On the other hand a great many people like to see their names in print. The remark “don’t put my name in the paper” often means “do put my name in the paper,” with little care as to the accompanying comment.

Many people have a terrible and I think needless fear of what the newspaper can do and say to make or unmake them, to give a book or a play a reputation or kill it outright. I notice that a play often becomes very popular when its first critics condemned it, and the same can be said of books. Uncle Tom’s Cabin, Mark Twain’s Innocents Abroad, Helper’s Irrepressible Conflict and Bret Harte’s Heathen Chinee were not advertised into notice by the Press. Their force made the Press advertise them.

The Press, which so often claims to “mould popular opinion” is in reality moulded by popular opinion and follows it, while sometimes claiming to lead it. There is a power which brings men and movements for greater or lesser periods into public notice, which the Press does not manufacture.

The Press which claims indirectly to have so much of the public morals and the public good in its care and keeping—this “lever of civilization” which will deluge its columns for days and weeks with the preliminaries of a prize fight or parades for a similar time the details of a scandal, places a great deal before the eyes of every boy and girl which seems to me neither civilized nor civilizing.

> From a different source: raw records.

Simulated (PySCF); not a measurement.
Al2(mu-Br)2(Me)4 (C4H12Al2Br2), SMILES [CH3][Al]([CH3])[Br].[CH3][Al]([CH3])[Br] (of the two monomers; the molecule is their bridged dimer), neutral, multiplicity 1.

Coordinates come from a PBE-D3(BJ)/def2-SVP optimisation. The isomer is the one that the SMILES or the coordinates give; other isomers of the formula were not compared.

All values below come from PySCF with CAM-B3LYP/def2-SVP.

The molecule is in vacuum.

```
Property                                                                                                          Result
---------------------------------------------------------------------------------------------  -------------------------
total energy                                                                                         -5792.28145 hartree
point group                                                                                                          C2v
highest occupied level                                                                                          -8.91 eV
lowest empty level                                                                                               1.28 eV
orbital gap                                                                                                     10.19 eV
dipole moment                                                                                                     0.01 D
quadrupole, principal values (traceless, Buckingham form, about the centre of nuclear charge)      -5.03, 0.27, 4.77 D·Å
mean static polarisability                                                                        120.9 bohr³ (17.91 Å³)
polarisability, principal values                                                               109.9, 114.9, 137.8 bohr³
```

I object here neither to the prize fight nor its publication. But I can’t think the man who spreads it all broadcast day after day before the community as a promoter of the highest refinement or civilization.

The Press of to-day is either ridiculing ideas or ignoring them entirely, which the Press of a near Future will treat as most important realities, just as fifty years ago, nine-tenths of the American newspapers treated the subject of human slavery. Did the Press of America mould public opinion in this respect or was it the idea that moulded public opinion first and as a necessary consequence the Press followed. Not that I advocate the idea that the editor should express himself far in advance of public opinion or rather of public knowledge. It is a very unwise thing to do. The inevitable result is the kick instead of the copper. Martyrdom is not the business of a newspaper. Many a leading editor of to-day deemed conservative and old fogyish is really more liberal and progressive than those who rail at him. But he is wiser than they and has learned that ideas which may be accepted and in full sway a century hence, cannot be argued as if in full fruition to-day. He may know also how to pave the way for a new idea, and is often doing it while his readers never realize his intent.

CHAPTER XXXV.
RECENT ANTIQUITY.

I was soon to leave for the Eastern States. When I realized that I was going, I found to my surprise that I had made a home in California, that it was an old home and about it clung all the memories and associations of an old home.

I wanted to visit the mines and take a farewell look at the camps where I had lived and worked in a period now fast becoming “old times,” and I went.

The term antiquity is relative in its character. Twenty years may involve an antiquity as much as 200 or 2,000. Indeed, as regards sensation and emotion, the more recent antiquity is the more strongly is it realized and more keenly felt. Standing to-day on the hillside and looking down on the site of the camp where you mined twenty-five years ago, and then going down that hill and treading over that site, now silent and deserted, and you realize, so to speak, a live antiquity. So far as ancient Greece or Rome are concerned, their histories would make no different impression on us if dated 600 years ago or 6,000. We are imposed upon by these rows of ciphers. They convey really no sense of time’s duration. They are but mathematical sounds. We know only that these nations and these men and women lived, ate, slept, drank, quarrelled, coveted, loved, hated, and died a long time ere we were born and that of it all we have but fragments of their history, or rather fragments of the history of a few prominent individuals.